Ms. Morgan had determined that the servicing of plants in large commercial offices, hotels, zoos, and theme parks would complement the existing wholesale distribution business. Frequently, OS was requested by its large clients to bid on a service contract. However, the company was neither staffed nor equipped to enter this market. Ms. Morgan was familiar with the major plant service companies in the Southeast and had suggested Green Thumbs, Inc. (GTI), as an acquisition target because of its significant market share and excellent reputation.
GTI had successfully commercialized a market that had been dominated by small local contractors and in-house landscaping departments. Beginning with a contract from one of the largest theme parks in the United States, GTI's growth in sales had compounded remarkably over its 8-year history. GTI had also been selected because of its large portfolio of long-term service contracts with several major Fortune 500 companies.

These contracted clients would provide a captive customer base for the wholesale distribution of OS's plant products.

At the National Horticultural meeting in Los Angeles this past March, Ms. Morgan and OS's chief financial officer, Jack Levine, had approached the owner of GTI (a closely held corporation) to determine whether a merger offer would be welcomed.

GTI's majority owner and president, Herb Merrell, had reacted favorably and subsequently provided financial data, including GTI's earnings record and current balance sheet. This data is presented in Tables 1 (below) and 2 (on the next page).

Jack Levine had estimated that the incremental cash inflow after taxes from the acquisition would be $18,750,000 for years 1 and 2; $20,500,000 for year 3; $21,750,000 for year 4; $24,000,000 for year 5; and $25,000,000 for years 6 through 30. He also estimated that the company should earn a rate of return of at least 16% on an investment of this type. Additional financial data for 2012 are given in Table 3.
TO DO

a. What is the maximum price that Organic Solutions should offer GTI for a cash acquisition? (Note: Assume the relevant time horizon for analysis is 30 years.)

b. If OS planned to sell bonds to finance 80% of the cash acquisition price found in part a, how might issuance of each of the following bonds affect the firm?

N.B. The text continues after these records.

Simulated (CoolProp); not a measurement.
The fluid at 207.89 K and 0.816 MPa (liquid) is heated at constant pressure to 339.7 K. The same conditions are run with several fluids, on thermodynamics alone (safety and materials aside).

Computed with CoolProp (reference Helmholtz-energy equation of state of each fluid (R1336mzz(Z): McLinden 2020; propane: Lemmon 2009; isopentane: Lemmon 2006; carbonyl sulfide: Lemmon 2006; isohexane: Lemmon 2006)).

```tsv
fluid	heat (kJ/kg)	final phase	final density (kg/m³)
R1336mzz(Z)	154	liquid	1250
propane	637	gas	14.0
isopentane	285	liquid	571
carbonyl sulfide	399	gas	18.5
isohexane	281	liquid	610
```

Describe the characteristics and pros and cons of each bond:

(1) Straight bonds.

(2) Convertible bonds.

(3) Bonds with stock purchase warrants attached.

c. (1) What is the ratio of exchange in a stock swap acquisition if OS pays $30 per share for GTI? Explain why.

(2) What effect will this swap of stock have on the EPS of the original shareholders of (i) Organic Solutions and (ii) Green Thumbs, Inc.? Explain why.

(3) If the earnings attributed to GTI's assets grow at a much slower rate than those attributed to OS's premerger assets, what effect might this have on the EPS of the merged firm over the long run?

d. What other merger proposals could OS make to GTI's owners?

e. What impact would the fact that GTI is actually a foreign-based company have on the foregoing analysis? Describe the added regulations, costs, benefits, and risks that are likely to be associated with such an international merger.